C H A P T E R 1

Introduction

Customers use mobile phones and other handheld devices for many tasks, such as making phone calls, taking photographs, playing games, organizing contact information, keeping a calendar of events, and accessing web sites. It is natural for them to want to do more than one of these tasks at a time. For example, a customer might not want to shut the address book to receive a flight-delay alert. The Java Wireless Client software, which can concurrently run multiple MIDlets, meets this need.

Device manufacturers and service providers also benefit from being able to run multiple MIDlets concurrently. This functionality enables them to write built-in (resident) applications, such as address books, in the Java programming language. Applications written in the Java programming language (Java applications) are easier to write and maintain, more portable, and easier to customize than those written in native code. The Java Wireless Client software meets this need too.

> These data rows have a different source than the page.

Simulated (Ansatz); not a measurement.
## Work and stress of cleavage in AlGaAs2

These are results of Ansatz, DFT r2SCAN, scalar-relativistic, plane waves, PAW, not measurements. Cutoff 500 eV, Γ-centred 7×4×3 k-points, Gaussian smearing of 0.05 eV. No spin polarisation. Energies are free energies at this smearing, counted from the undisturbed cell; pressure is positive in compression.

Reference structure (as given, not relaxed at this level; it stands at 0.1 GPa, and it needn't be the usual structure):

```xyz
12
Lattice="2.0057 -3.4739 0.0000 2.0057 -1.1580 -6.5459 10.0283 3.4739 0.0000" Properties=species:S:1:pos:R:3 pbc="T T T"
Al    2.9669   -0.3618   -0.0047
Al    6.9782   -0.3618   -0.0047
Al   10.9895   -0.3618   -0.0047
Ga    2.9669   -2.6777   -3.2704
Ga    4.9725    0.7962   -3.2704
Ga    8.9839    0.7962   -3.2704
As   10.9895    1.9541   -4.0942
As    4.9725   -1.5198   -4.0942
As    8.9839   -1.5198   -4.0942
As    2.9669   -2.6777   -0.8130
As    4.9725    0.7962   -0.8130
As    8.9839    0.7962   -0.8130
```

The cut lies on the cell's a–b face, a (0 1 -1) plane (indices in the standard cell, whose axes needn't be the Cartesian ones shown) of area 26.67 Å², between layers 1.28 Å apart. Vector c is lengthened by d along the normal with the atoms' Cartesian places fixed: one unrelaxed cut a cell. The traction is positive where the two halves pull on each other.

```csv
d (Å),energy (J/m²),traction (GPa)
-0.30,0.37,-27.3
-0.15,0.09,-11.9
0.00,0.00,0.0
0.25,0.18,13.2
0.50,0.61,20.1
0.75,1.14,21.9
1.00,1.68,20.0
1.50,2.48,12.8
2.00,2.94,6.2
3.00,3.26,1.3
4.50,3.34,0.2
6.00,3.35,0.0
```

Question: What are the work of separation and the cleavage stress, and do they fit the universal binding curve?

In addition, the Java Wireless Client software enables MIDlet writers to take advantage of multitasking without changing their code. MIDlet suites that run in the Java Wireless Client software's multitasking environment are no different from any other MIDlets: They have no new APIs and they have the same life cycle. The MIDP 2.1 Specification advises all MIDlet writers about managing resources when the MIDlet is paused and resumed. In a multitasking environment, a MIDlet might compete with other MIDlets for resources, so it is more important than ever for MIDlet writers to follow that advice and to use resources carefully.

Multitasking

The Connected Limited Device Configuration HotSpot trademark Implementation can run multiple Java applications within a single operating system (OS) process. Historically, a CLDC virtual machine (VM) could run one Java application at a time, and each virtual machine typically required its own OS process. Running more than one Java application meant running more than one OS process. This could use too many resources on some small devices. The multitasking feature enables a single virtual machine, in a single OS process, to function as multiple virtual machines. From the standpoint of each Java application, it is running in a separate virtual machine.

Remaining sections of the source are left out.